The US Dollar (USD) found firmer terrain at the start of the week and received some help in late European hours from President Trump’s claim that tariffs on Canada and Mexico are moving ahead. The 25% duties were delayed by one month at the start of February, and Monday 3 March is the new deadline to avert a USMCA trade war, ING’s FX analysts Francesco Pesole notes.

USD can edge back lower today

“We’d not be surprised to see Trump raise the tariff threat until the last minute to gain negotiating leverage, like in February. Our working assumption remains that 25% tariffs on Mexico and Canada won’t materialise, and markets are also pricing in only a modest risk of that happening. We could see FX taking the threat more seriously along the week, so USD/CAD and USD/MXN face near-term upside risks.”

“On the data side, expect quite a lot of scrutiny on today’s Conference Board consumer confidence. The index jumped in November after the US election but declined in December and January. Consensus is looking at another slowdown to 102.5 from 104.1, with 100 potentially being the pain level for a market reaction. We’ll also see the Richmond Fed indices today after regional Fed activity measures (from Chicago and Dallas) came in soft yesterday.”

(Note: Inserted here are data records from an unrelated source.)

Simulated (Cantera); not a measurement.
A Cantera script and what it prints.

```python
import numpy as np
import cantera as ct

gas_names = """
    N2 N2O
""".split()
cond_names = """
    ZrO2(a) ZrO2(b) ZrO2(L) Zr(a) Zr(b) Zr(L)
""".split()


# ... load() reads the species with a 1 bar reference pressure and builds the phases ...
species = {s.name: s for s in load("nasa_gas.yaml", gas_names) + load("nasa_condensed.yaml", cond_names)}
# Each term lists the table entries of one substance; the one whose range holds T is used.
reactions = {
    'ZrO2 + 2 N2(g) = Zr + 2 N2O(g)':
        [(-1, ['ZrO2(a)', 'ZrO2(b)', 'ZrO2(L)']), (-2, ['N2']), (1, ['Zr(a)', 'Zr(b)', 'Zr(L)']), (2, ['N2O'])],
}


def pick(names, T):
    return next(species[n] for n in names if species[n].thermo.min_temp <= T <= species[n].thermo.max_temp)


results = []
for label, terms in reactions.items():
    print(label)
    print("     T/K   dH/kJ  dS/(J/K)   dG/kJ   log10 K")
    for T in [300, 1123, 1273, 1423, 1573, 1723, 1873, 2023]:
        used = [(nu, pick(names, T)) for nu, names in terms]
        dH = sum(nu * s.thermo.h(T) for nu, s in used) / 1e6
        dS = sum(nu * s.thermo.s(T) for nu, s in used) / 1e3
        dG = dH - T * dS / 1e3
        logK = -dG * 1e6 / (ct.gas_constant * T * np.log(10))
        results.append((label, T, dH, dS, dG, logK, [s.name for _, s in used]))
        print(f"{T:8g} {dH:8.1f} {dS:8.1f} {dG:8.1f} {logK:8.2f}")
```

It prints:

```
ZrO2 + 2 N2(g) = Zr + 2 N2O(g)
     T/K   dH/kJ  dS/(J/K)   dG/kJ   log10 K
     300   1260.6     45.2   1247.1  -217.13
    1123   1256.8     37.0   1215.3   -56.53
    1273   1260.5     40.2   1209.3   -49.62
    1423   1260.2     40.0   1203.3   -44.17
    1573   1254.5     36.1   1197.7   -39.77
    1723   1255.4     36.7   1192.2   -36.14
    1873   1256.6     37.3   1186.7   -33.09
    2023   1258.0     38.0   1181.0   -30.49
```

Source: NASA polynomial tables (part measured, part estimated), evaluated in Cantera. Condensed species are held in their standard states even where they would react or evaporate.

“We outlined yesterday how we did not expect this week to have one-way traffic in the dollar. The upside risks for USD today primarily stem from other hawkish comments on tariffs by Trump or other US officials. Barring that, and considering the market’s tendency to call the bluff on tariffs, we think the dollar can edge back lower today as consumer confidence risks disappointing. That would feed into a growing narrative of softening consumption, and favour some dovish repricing of Fed expectations.”